Jim Baen’s Universe, one of the top markets of the SFF genre, is closing. Unfortunate for two reasons: it was a big, very well-paying market, and it was a big important experiment in actually charging money for its web-based content.

Given how many online magazines put all their stories out there for free, I’m not sure how successful a subscription-based model can ever be. I don’t mean I don’t think they’ll work: I simply mean I have no idea whether they can compete and thrive. The death of one big subscription-based magazine doesn’t mean anything, really. It was just one place, and it seems to have been founded on a top-down model of profitability: start off with a known brand, invest a lot up front, pay big money for big names, then use all that to try to drum up enough readership to match or exceed costs before the initial capital dries up.

It could be that model for a short fiction market just doesn’t shake out well in the online environment, or it could be that it just didn’t work well in this specific case. I hope someone else gives it a shot soon so we can find out.

The other main subscription startup model, like M-Brane SF, is to start off with very little capital and very little expenses–it is a paying market (which when I’m looking for places to submit to is the difference between considering it and ruling it out immediately), but it’s run off Blogger (and still looks better than most online SFF mags), is distributed by PDF, and can’t have much of the way in overhead costs other than what it pays its authors.

The thinking here’s both identical to and opposite of the JBU plan: start off small, then once you stop running in the red, that’s when you can start plugging real money back into attracting talent, getting your name out there, and proving to a wide audience you’ve got something worth plunking down a couple bucks for, something it’s difficult or impossible to find for free.

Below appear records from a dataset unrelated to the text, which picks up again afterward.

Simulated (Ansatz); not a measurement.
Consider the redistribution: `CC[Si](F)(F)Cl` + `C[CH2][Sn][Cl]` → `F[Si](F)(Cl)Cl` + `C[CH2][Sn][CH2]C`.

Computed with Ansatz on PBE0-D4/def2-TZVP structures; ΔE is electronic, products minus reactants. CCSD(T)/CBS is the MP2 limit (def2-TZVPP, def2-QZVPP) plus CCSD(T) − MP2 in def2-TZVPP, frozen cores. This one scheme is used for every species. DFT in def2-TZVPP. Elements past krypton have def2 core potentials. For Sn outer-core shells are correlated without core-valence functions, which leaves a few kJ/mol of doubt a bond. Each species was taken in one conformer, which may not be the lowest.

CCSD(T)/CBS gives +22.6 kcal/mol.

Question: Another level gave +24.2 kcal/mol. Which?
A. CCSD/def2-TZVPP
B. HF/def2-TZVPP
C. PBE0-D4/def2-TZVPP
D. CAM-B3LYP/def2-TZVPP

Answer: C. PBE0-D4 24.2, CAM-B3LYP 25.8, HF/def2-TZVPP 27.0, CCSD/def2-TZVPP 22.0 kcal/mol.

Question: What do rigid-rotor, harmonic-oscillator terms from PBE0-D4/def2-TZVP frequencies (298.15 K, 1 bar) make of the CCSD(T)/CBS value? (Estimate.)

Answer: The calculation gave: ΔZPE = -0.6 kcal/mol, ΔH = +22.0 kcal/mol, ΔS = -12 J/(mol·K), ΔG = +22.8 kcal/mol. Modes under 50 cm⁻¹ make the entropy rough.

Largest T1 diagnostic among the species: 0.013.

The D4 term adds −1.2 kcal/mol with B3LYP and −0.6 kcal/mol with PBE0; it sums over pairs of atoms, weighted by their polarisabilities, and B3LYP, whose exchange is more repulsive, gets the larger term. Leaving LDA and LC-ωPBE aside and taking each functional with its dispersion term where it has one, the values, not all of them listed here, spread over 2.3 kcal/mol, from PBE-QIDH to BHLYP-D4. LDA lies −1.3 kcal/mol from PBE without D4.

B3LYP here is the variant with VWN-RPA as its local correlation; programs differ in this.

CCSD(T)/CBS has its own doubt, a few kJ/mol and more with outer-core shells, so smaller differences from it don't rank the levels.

Because there is simply no way to eliminate the free content model. I’ve seen some talk about getting other mags to change their way of thinking, for everyone to band together and charge readers for what they’re putting out there, but given the internet environment–all but total anarchy, huge populations of people whose self-confidence outstrips their ability, the unending energy of people to provide their thoughts and content not in order to make a living off it but just because they need to be heard–free content is never going away.

In an awful lot of ways, the ease of setting up a website is actually a bad thing. Anyone who wants to start up a webzine can do so with minimal investment, which means hobbyists, incompetents, and lunatics are all out there on the same playing field with the pros and the people who take it seriously.

We’ve got way too many writers, too, way too many kinda-good authors to fit in the limited space of the big magazines; once they get rejected there, they shoot their stories off to the next level down, or the one below that, or to some dork’s flashing Geocities unicorn zine. A lot of fine fiction ends up placed with markets that don’t really deserve it–but if a bad market ends up running a lot of good fiction, is it really a bad market after all?

There’s a huge supply of writers who expect little or nothing for their labor. On the other side, the entry fee to the publishing game is basically zero. How do you expect to stop editors from giving it away for free? Unionize the Internets? Beat up everyone who posts a story without a price tag on it?

Pouring energy into reversing established web culture is useless when every part of the environment opposes those efforts by its very nature. Free fiction will always be out there. Shit-tons of it. Some of that shit will even be pretty good.

I think JBU realized that. I think that’s why they paid for real talent, stuff you can’t find anywhere else online. Hell if I know why they went under, whether it was bad luck or bad decisions or if paid subscription models simply can’t support a pro market in this medium. But they were trying to work with the environment rather than against it. That’s the one thing anyone hoping to charge for web-based content needs to keep in mind.